3 The Lucas and Kanade algorithm

The Lucas and Kanade algorithm [22, 23] takes a digital video as the only data source and computes the optical flow for the corresponding image sequence. The result is a sequence of two-dimensional arrays of optical flow vectors, with each array associated to an image of the original sequence and each vector associated to an image pixel. The algorithm analyzes the sequence frame by frame and performs several tasks. Some of them require some previous and some following images of the image being processed, so the optical flow is not computed for some of the images at the beginning and at the end of the sequence.

The Lucas and Kanade algorithm computes the optical flow using a gradient based approach, so it calculates the spatiotemporal derivatives of intensity of the images. This method assumes that image intensity remains constant between frames of the sequence, a common assumption in many algorithms:

I (x, y, t) = I (x + uΔt, y + vΔt, t + Δt)

(1)

This expression, using a Taylor series and assuming differentiability, can be expressed by the motion constraint equation:

I_{x} uδt + I_{y} vδt + I_{t} δt = O (u^{2} δ t^{2}, v^{2} δ t^{2})

(2)

In a more compact form, taking δ t as the time unit:

\nabla I (x, t) \cdot v + I_{t} (x, t) = O (v^{2})

(3)

where ∇I (x,t) and I_t (x,t) represent the spatial gradient and temporal derivative of image brightness, respectively, and $O (v^{2})$ indicates second order and above terms of the Taylor series expansion.

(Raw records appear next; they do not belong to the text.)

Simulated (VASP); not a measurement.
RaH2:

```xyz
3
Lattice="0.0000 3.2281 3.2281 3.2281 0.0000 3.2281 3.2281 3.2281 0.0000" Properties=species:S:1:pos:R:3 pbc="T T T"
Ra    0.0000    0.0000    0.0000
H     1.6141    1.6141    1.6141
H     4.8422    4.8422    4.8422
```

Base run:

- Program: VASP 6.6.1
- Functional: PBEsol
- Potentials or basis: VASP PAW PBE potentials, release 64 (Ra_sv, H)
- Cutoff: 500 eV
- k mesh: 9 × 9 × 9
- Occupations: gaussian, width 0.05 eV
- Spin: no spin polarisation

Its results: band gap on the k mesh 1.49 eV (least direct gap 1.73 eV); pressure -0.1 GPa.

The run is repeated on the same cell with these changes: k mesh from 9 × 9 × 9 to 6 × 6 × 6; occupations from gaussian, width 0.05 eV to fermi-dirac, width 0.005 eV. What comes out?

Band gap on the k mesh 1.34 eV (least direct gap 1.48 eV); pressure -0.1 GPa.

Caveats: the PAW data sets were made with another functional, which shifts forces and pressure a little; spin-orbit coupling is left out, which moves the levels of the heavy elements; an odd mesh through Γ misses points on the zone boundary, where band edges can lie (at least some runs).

In this method, the image sequence is first convolved with a spatiotemporal Gaussian operator to eliminate noise and to smooth high contrasts that could lead to poor estimates of image derivatives. Then, according to the Barron et al. implementation, the spatiotemporal derivatives I_x, I_y, and I_t are computed with a four-point central difference.

Finally, the two velocity components, v = (v_x,v_y), are obtained by a weighted least squares fit with local first-order constraints, assuming a constant model for v in each spatial neighborhood and by minimizing

\sum_{x \in N} W^{2} (x) {[\nabla I (x, t) \cdot v + I_{t} (x, t)]}^{2}

(4)

where W(x) denotes a window function that assigns more weight to the center. The solution is obtained from

v = {(A^{T} W^{2} A)}^{- 1} A^{T} W^{2} b

(5)

where, for n points $x_{i} \in N$ at a single time t

A = [∇I (x₁),...,∇I (x_n)]^T
W = diag [W (x₁),...,W (x_n)]
b = – (I_t (x₁),...,I_t (x_n))^T

The product A^TW²A is a 2 × 2 matrix given by:

A^{T} W^{2} A = [\begin{matrix} \sum W^{2} (x) I_{x}^{2} (x) & \sum W^{2} (x) I_{x} (x) I_{y} (x) \\ \sum W^{2} (x) I_{y} (x) I_{x} (x) & \sum W^{2} (x) I_{y}^{2} (x) \end{matrix}]

(6)

where all the sums are taken over points in the neighborhood .

3.1 Implementation

In this section, the sequential implementation of the Lucas-Kanade algorithm proposed by Correia [26, 27] is described because this implementation has been used as the starting point for the parallelization.

This implementation starts by smoothing the image sequence with a spatiotemporal Gaussian filter to attenuate temporal and spatial aliasing, as shown in [24]. As it applies a smoothing Gaussian filter with σ = 3.2, it requires 25 pixels: the central pixel and 4 σ (12) pixels on each side of this center pixel:

\frac{1}{\sqrt{2 π} σ} e^{- \frac{x^{2}}{2 σ^{2}}}

(7)

This one-dimensional symmetric Gaussian filter is applied three times, first on the temporal ‘t’ dimension, then on the spatial ‘X’ dimension, and finally on the spatial ‘Y’ dimension. Therefore, it needs 12 pixels on each side of the center pixel, and 4σ images (12) previous and next to the image being processed.

The result of applying the smoothing Gaussian filter on an image can be seen in Figure 1, which shows the original image, Figure 1a, and the three steps, the result for the temporal filter, Figure 1b, for the spatial filters, Figure 1c, and the global result, Figure 1d.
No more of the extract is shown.